U.S. Senate Republican Policy Committee - Larry E. Craig, Chairman - Jade West, Staff Director

September 3, 1997

Congress Most Vulnerable Constitutionally When Regulating Speech

How Much Campaign "Reform" Will the Constitution Tolerate?

The Congressional Research Service maintains a list of those acts of Congress which the U.S. Supreme Court has held to be unconstitutional (whether in whole or in part). At the end of the Court's most recent term, that list showed 139 instances: The first was in 1803, in the momentous case of Marbury v. Madison, and the most recent was on June 27 when the Court held that part of the Brady Handgun Act was unconstitutional.

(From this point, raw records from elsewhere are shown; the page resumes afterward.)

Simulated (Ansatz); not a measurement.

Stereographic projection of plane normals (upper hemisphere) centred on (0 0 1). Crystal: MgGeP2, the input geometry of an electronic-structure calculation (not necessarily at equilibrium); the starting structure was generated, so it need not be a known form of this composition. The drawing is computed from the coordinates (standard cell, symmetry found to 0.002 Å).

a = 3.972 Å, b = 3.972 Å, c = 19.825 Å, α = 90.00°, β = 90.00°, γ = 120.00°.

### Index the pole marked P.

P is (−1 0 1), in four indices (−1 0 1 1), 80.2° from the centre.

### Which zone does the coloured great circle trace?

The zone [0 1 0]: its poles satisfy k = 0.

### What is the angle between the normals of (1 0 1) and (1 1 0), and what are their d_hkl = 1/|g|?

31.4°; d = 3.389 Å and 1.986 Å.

The Supreme Court is especially skeptical of congressional enactments that restrain speech -- even if motivated by the best of intentions. That constitutional skepticism is, of course, anchored in the text of the First Amendment, which reads in part, "Congress shall make no law . . . abridging the freedom of speech or of the press. . . ." Campaign "reform" acts are always motivated by the best of intentions; at the same time, campaign "reform" acts always involve First Amendment freedoms.

The modern era of congressional campaign "reform" began with the passage of the Presidential Election Campaign Fund Act in 1971 and the Federal Election Campaign Act (FECA) in 1972. The first Supreme Court case reviewing those "reforms" was Buckley v. Valeo which was decided in 1976.

In an attempt to identify recent instances in which the constitutional vision of Congress clashed with the constitutional vision of the Supreme Court, we reviewed the CRS list and found 24 decisions in which a post-1971 act of Congress has been held unconstitutional. A strong plurality of those rejections involved the First Amendment and a disproportionate number involved campaign "reforms." Congress is most vulnerable constitutionally when it is regulating speech, particularly political speech, and campaign "reform" laws are laws that regulate political speech. Of the 24 instances, there have been --

Surprisingly, all of the nine First Amendment cases were speech cases. There were no petition cases, assembly cases, press cases, or religion cases. (The one case that ostensibly was a religion case, City of Boerne v. Flores (1997) (striking down the Religious Freedom Restoration Act), was a Fourteenth Amendment case, not a First Amendment case.) Of the nine First Amendment cases, five concerned political speech (which is at the "core" of the First Amendment) and four of those five were campaign "reform" cases. The remaining four cases were more at the periphery of the First Amendment than at its core, but the congressional acts were found unconstitutional nevertheless.

Cases in Which the U.S. Supreme Court Held a Post-1971 Act of Congress
Unconstitutional Under the First Amendment:

  1. Cases Involving "Core" Political Speech/Expression

    1. Laws Involving Campaign "Reforms"
      • Buckley v. Valeo, 424 U.S. 1 (1976) (per curiam) (FECA)
      • Federal Election Commission v. National Conservative Political Action Committee, 470 U.S. 480 (1985) (Presidential Election Fund Act, enacted Dec. 10, 1971)
      • Federal Election Commission v. Massachusetts Citizens for Life, 479 U.S. 238 (1986) (FECA)
      • Colorado Republican Federal Campaign Committee v. Federal Election Commission, 116 S. Ct. 2309 (1996) (FECA)

    2. Other Laws
      • United States v. Eichman, 496 U.S. 310 (1990) (flag burning)

  2. Cases Not Involving "Core" Political Speech/Expression

    1. Laws Regulating Speech/Expression by Government Employees
      • United States v. National Treasury Employees Union, 513 U.S. 454 (1995) (honoraria for certain Executive Branch employees)

    2. Laws Regulating Indecent Speech/Expression
      • Sable Communications of California v. Federal Communications Commission, 492 U.S. 115 (1989)
      • Denver Area Educational Telecommunications Consortium v. Federal Communications Commission, 116 S. Ct. 2374 (1996)
      • Reno v. American Civil Liberties Union, 117 S. Ct. 2329 (1997)

    As this analysis shows, Congress is more likely to run afoul of the Supreme Court in the area of campaign finance "reform" than in any other area of the law. Campaign "reform" laws always involve free speech/expression, but the First Amendment forbids Congress to make any law "abridging the freedom of speech" -- especially political speech.